London Daily

Focus on the big picture.
Friday, Oct 31, 2025

Limbo review – heart-rending portrait of refugees stranded in Scotland

Limbo review – heart-rending portrait of refugees stranded in Scotland

Ben Sharrock announces himself as a master of atmospheric film-making with this stirring drama about a Syrian migrant

What a thoroughly wonderful sophomore feature from the British director Ben Sharrock – witty, poignant, marvellously composed and shot, moving and even weirdly gripping. Despite an elegant deadpan style established from the outset, Sharrock soon gets you to invest in the characters and care deeply about what happens to them. Limbo is about refugees and asylum seekers in Britain, and it’s a bracingly internationalist and non-parochial piece of work: film-making with a bold view on the world but also as gentle and intimate as a much-loved sitcom. It reminded me at various moments of Aki Kaurismäki or Elia Suleiman or Bill Forsyth, with a distinct touch of Bruce Robinson’s Withnail And I.
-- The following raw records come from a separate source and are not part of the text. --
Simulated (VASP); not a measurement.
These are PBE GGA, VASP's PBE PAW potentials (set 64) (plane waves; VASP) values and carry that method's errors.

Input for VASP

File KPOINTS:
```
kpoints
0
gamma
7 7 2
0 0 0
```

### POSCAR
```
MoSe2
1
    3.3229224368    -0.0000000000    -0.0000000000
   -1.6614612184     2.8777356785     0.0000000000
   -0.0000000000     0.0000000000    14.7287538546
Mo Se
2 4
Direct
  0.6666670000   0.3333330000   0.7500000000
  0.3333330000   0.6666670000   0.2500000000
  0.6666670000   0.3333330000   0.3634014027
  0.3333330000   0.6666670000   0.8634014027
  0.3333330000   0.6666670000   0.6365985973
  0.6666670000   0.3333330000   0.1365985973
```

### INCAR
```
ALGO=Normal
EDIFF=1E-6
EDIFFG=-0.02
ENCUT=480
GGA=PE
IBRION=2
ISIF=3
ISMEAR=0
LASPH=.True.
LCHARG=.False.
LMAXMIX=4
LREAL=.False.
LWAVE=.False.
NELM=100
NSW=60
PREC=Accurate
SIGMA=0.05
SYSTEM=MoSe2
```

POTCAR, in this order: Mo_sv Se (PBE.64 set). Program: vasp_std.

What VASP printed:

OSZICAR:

The setting is an impossibly bleak and starkly beautiful Scottish island, fictional and mostly deserted, almost resembling a stage-set for Waiting For Godot (but filmed partly on Uist in the Outer Hebrides). Here a number of refugees from Syria and elsewhere – single men with no families – have been relocated in grimly functional hostels with a bare-minimum subsistence allowance. Forbidden to do any paid work, they must simply wait for the official word on whether they can stay. And as the narrator says at the beginning of Casablanca: they wait … and wait … and wait. The situation is taken broadly from real life.

There is Farhad (Vikash Bhai), who has come to Britain largely because he is a Freddie Mercury superfan, an essentially cheerful or at any rate stoic guy from Afghanistan. There is Abedi (Kwabena Ansah) and Wasef (Ola Orebiyi), brothers from Nigeria who are always quarrelling – once after viewing some Friends DVDs, about the issue of Ross believing himself to be “on a break” from dating Rachel, and then a serious falling out about the viability of Wasef’s dream of playing football for Chelsea.


Most dramatically there is Omar – a hugely gentle and intelligent performance from Amir El-Masry – who has left Syria with his family. But his mum and dad are still in Turkey while Omar took the gamble on moving onward to try for residency in the UK. Meanwhile his brother has gone back to Syria – or never left in the first place – to fight Assad. Omar is stricken with repressed rage, guilt and doubt that he has amputated his Syrian identity to spend his days on this godforsaken island in the middle of nowhere. Omar is (or was) a brilliant musician, a soloist on the oud, a stringed instrument. He can’t play at the moment, supposedly because of a wrist injury, but this is just an excuse: he is creatively and spiritually blocked. El-Masry superbly conveys Omar’s fear that to play the oud under these wretched circumstances would be an act of futility and disloyalty. He carries his oud around in its case, as Farhad says, like a coffin for his soul.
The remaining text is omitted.